Ahmed Masoud, a Palestinian playwright based in the UK, has been found to be in breach of data protection regulations following a stunt earlier this year. He had advertised that a play called “Obliterated” would be performed at Amnesty International’s headquarters on 9 August 2019, starring the actress Maxine Peake, with free tickets through Eventbrite.
However, there never was a play, and the personal information of over 2,500 people who had registered to see the play was misused to send out propaganda on behalf of Masoud and Peake, complaining about a theatre in Gaza that had been bombed by Israel earlier that year. According to Israel, the building was used by Hamas’s interior security unit.
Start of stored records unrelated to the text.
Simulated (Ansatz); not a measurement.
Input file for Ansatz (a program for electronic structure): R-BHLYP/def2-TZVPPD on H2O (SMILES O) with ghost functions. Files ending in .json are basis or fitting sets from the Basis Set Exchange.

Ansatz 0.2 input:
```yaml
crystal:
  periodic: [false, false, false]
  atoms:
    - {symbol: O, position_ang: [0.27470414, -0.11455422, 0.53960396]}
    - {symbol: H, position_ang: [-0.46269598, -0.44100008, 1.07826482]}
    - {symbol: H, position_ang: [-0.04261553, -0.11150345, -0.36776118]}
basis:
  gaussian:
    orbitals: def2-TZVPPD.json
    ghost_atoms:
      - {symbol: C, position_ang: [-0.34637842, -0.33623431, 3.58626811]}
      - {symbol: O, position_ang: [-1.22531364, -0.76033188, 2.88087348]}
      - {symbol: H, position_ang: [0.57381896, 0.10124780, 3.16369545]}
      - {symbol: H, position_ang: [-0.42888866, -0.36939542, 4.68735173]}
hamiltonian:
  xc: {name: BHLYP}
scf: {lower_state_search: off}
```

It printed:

Some of those who had booked tickets through Eventbrite were concerned that Masoud and Amnesty International now had their persona data. UKLFI advised them to complain to the Information Commissioner’s Office (ICO) about the misuse of their personal data in flagrant breach of the Data Protection legislation. Ambrosine Chetrit followed this up and the ICO has now found that Mr Masoud failed to comply with his data protection obligations.
Article 5 of the General Data Protection Regulation sets out key principles regarding the processing of personal data, which mean that data controllers must be clear with individuals about how their personal data will be used and then ensure that they do not then process it in ways those individuals would not reasonably expect.
In addition, the Privacy and Electronic Communications Regulations set out specific requirements regarding electronic direct marketing, including by email. Consent is normally required to send direct marketing to an individual.
The ICO noted that people had provided their personal data, including their email addresses, in order to obtain tickets to the play. This personal data was then used for a different purpose, in that direct marketing promoting a political campaign was sent to people’s email addresses via Eventbrite without their consent.
The ICO informed Mr Masoud of its view of this complaint and provided him with further guidance to aid compliance in any future or other ongoing projects. A record of the case will be kept on file to help inform the ICO’s view of the way Mr Masoud processes personal data. The ICO considered that further action is not necessary at this stage since Mr Masoud no longer has access to the personal data – the event page has been closed and all data has been deleted by Eventbrite.
The ICO also concluded that Amnesty International was not the data controller, hence not itself in breach of the legislation.